Advancing gender parity in STEM: CTBTO celebrates women and girls in science
On 11 February, international organizations, including the Comprehensive Nuclear-Test-Ban Treaty Organization (CTBTO) in Vienna, mark the International Day of Women and Girls in Science.
CTBTO’s Executive Secretary, Robert Floyd, an International Gender Champion, views the day as an opportunity to reiterate his commitment to gender inclusion in advancing the work of CTBTO, stating, “On this day, and every day, I reaffirm my dedication to having talented women from around the world join us in advancing our common mission: putting an end to nuclear testing for a safer world.”
Despite the progress made in recent years, women and girls continue to encounter significant obstacles to their participation in science, technology, engineering, and mathematics (STEM) fields. UNESCO reports that women make up only 33.3 percent of researchers globally.
The CTBTO is committed to increasing women’s representation and participation within the Organization, particularly in its technical Divisions.
Currently, women make up 39 percent of Professional (P) Staff positions and 56 percent of General (G) Service Staff positions, accounting for 45 percent of CTBTO’s personnel overall. Additionally, women account for 45 percent of all P-5 posts and 57 percent of P-2 posts, and gender parity has been achieved at the Director level, with an equal number of male and female Directors.
In November 2023, the Organization introduced the CTBTO Jobs Bulletin, enabling States Signatories to share employment listings with qualified candidates and promote increased applications from women candidates.

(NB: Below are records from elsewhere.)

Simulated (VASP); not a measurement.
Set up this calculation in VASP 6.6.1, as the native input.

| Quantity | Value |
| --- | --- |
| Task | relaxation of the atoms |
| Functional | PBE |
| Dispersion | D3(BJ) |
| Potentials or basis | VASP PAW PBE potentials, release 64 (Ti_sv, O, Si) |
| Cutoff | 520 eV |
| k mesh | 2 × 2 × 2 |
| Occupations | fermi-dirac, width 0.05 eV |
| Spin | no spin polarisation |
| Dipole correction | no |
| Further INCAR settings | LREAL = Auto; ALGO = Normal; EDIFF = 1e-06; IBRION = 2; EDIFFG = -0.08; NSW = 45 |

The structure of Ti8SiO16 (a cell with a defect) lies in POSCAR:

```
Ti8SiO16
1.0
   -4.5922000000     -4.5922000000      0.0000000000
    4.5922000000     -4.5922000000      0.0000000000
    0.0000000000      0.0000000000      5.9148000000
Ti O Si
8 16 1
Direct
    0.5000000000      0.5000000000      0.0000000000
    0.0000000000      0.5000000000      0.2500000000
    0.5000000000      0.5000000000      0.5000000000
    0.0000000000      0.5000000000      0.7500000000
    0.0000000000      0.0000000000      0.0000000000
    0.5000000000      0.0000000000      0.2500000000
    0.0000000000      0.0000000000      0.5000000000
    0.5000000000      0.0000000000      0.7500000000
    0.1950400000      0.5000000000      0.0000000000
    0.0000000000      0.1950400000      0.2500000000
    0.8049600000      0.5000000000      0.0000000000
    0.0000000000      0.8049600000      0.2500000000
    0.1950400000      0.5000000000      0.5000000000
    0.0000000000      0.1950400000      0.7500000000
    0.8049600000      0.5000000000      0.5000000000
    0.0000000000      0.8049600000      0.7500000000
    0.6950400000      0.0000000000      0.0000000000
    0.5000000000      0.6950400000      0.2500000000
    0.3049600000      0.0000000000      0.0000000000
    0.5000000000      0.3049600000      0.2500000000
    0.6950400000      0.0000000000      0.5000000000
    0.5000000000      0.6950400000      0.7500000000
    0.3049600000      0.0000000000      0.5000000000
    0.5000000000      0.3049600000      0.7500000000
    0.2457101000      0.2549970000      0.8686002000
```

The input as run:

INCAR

The CTBTO also strives to promote a cultural shift in the workplace by requiring all staff members to complete training on gender equality, unconscious bias, and preventing sexual harassment.
Beyond these efforts, the Organization has engaged in multiple programmes to advance the careers of early-career women in STEM and provide insights to girls interested in these disciplines.
One such initiative is the CTBTO Mentoring Programme. Launched in 2022, the programme has supported 25 early-career women from all around the world, prioritising candidates from underrepresented geographical regions. This initiative provides specialised technical training to participants through one-on-one mentoring with CTBTO staff and capacity building workshops to develop their skills, enhance their knowledge base and cultivate their professional network, amongst other trainings. Last year, the Organization received over 130 applications for the programme and selected 13 women from Africa, Eastern Europe, Latin America and the Caribbean, Middle East and South Asia, North America and Western Europe, South-East Asia, Pacific, and Far East.
Océane Van Geluwe, a former mentee and nuclear project management assistant from France, highlighted the guidance and support extended by her mentor, which she said fostered a “supportive environment for both skill development and confidence building.”
According to the CTBTO’s Gender Focal Point, Deniz Iskendarova, “This has been an impactful initiative. One way to measure its effectiveness is through news of mentees securing employment and receiving external recognition, including a mentee hired as an expert in the Multilateral Diplomacy Programme at the United Nations Institute for Training and Research (UNITAR).
Another initiative is the annual Vienna Daughters’ Day, Wiener Töchtertag in German, a city-wide event in partnership with the City of Vienna. This event introduces girls, aged 11 to 16, to various career opportunities. Each year CTBTO, along with other Vienna-based international organizations, offers sessions where staff provide insights into the work of the Organization’s technical Divisions; the International Monitoring System (IMS), the International Data Centre (IDC) and On-site Inspection (OSI).
The IDC for its part, is actively boosting women's involvement in capacity building and training activities by mainstreaming gender inclusion into its participant selection process. As a result, in Eastern Europe the proportion of female participants increased from 40 percent in 2022 to 54.55 percent in 2023. Similarly, in the South-East Asia, Pacific, and Far East region, the percentage of female participants nearly tripled from 15.38 percent in 2022 to 41.38 percent in 2023.
Capacity building programmes aim to equip nationals of States Signatories with knowledge and skills in verification-related disciplines, including the use of IMS data and IDC products, as well as the establishment and operation of National Data Centres (NDC).
The International Day of Women and Girls in Science provides an opportunity to recognise CTBTO's strides towards achieving gender parity and encourages renewed focus on the work that lies ahead. The Organization's commitment to diversity and inclusion will continue through promoting increased participation of women in its capacity building trainings as well as through initiatives like the Mentoring Programme and Daughters' Day, supporting skills development for the next generation of talent, and attracting diverse applicants across gender to actively increase women’s participation in advancing the mission to ban nuclear testing.